Registration of a company in the Netherlands is an opportunity to bring business to new latitudes and receive numerous privileges from a prestigious European jurisdiction. The country is one of the richest in the world, and one of the four leaders of the European Union ranking 20th in the ranking of member states of the Organization for Economic Cooperation and Development. Non-residents are provided with favorable conditions for setting up a company and doing business in the Netherlands, the opportunity to enter the European market to increase capital and numerous tax benefits.
The main advantages of registering a company in the Netherlands
The key pluses of doing business in the Netherlands are:
- A stable economy showing strong growth;
- Entering the European market, which contributes to capital growth and an increase in exports and imports;
- Possibility of opening a subsidiary company and a branch on the territory of any country of the European Union;
- Trade within the EU without customs barriers;
- A record low amount of the authorized capital, from 0.01 euros, which allows registering a limited liability company without an initial payment;
- Favorable tax legislation, protection against double taxation;
- No tax on capital gains, interest on dividends, and royalties;
- The right to obtain a residence permit in the Netherlands for two years and extend it;
- Reliability of the legal system, strong government support, and legal protection for business owners;
- Lack of foreign exchange controls for foreign firms.

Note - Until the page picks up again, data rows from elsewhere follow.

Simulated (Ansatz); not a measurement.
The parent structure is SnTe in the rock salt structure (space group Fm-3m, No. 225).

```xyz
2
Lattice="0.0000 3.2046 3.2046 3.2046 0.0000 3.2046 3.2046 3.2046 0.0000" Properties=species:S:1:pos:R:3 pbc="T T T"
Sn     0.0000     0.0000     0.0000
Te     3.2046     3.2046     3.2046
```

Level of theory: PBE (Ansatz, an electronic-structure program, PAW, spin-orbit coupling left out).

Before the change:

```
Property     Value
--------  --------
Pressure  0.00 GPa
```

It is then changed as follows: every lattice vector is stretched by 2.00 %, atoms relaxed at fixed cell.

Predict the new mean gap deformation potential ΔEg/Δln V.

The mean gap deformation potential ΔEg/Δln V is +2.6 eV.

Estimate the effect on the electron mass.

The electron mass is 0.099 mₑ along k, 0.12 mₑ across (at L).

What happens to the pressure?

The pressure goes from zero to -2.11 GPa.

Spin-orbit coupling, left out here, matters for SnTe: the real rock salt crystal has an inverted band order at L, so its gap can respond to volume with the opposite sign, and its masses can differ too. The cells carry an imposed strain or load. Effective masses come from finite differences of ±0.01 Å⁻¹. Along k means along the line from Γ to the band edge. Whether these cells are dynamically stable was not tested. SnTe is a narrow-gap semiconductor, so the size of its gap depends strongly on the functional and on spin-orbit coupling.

Forms of doing business in the Netherlands
Before registering a company in the Netherlands, you should choose the legal form of the enterprise. In the Netherlands, there are 10 forms of doing business. But for a non-resident, according to statistics, the most interesting is the establishment of a private (Besloten Vennootschap or BV) and public (Naamloze Vennootschap, NV) limited liability company.
Private limited company BV in the Netherlands
To open BV in the Netherlands, the authorized capital of 0.01 euros is enough. In the future, it is expected to increase. The company must necessarily have an office in the Netherlands.
The ownership of a Dutch company is divided into shares, the value of which limits the financial liability of the founders. The act of their sale or transfer to a third party requires notarial confirmation; without certification by a notary, the procedure has no legal force.
The company must have at least 1 participant – a shareholder and a director. The sole founder can act as a leader.
One of the important advantages of registering BV in the Netherlands is the limited liability of the founders. It means that personal property and savings are not in danger.
Public limited company NV in the Netherlands
The founding of a public limited company (Naamloze Vennootschap, NV) is beneficial to large investors. The minimum share capital is 225,000 euros. 20% of it (45,000 euros) is payable upon company registration.
The issue of priority and preferred shares is permitted, and a register of shareholders is maintained with full information about them: name and surname, address, number of shares, and amounts paid.
The transformation of a Dutch public company into a private one and vice versa is allowed.
The procedure for registering a company in the Netherlands
Setting up a new company in the Netherlands takes no more than 3-4 weeks. According to the legislation, a resident of any state can open a company. There are no restrictions on residency. The personal presence of the founder during the signing of the documents is not required.
Selection of a unique name for the company
First of all, it should not be misleading. It means it cannot be identical, resemble, or cause an association with an existing company. Also, the name of a Dutch firm should not demonstrate belonging to the royal family or government authorities. The name must include the legal form of registration of the company – in full or as an abbreviation, for example, BV, NV.
The choice of the registration form of the enterprise
Most often, a private limited company BV is registered to conduct business in the Netherlands. For large investments, it is more expedient to establish a public limited liability company.
Opening a bank account and paying the authorized capital
In the next step, you need to open an account with a Dutch bank, which will place the authorized capital. Depending on which organizational and legal form is chosen, its minimum value varies from 0.01 euros for a private limited liability company and 45,000 euros for a public one.
Preparation of a package of documents
To register a company in the Netherlands, you need to collect the documents of the founders. The standard list includes a passport, a copy of the passport certified by a notary, an extract from the place of registration, and the TIN of the top manager and beneficiaries. It is also necessary to provide such information as the name of the company, types of planned activities, legal address in the Netherlands, and contacts.
Selection of a legal address
The presence of a registration office (physical or virtual) in the Kingdom of the Netherlands is required.
Preparation and signing of the charter
The document regulates the size of the authorized capital, features of enterprise management, and other points. Prepare 2 versions of the charter – in English and Dutch. The document is signed by the shareholders and the managing director in the presence of a notary.
Registration of the company
After the preparation of the documents, they, along with the completed application for opening a company, are sent to the Netherlands Chamber of Commerce, where they are checked. If there are no complaints, a new company is registered. The company receives a registration number. In parallel, the announcement of the opening of the company is published in the Official Gazette of the Netherlands. After registration, the tax office sends to the address of the company information about the fiscal number, login, and password to enter the taxpayer’s account.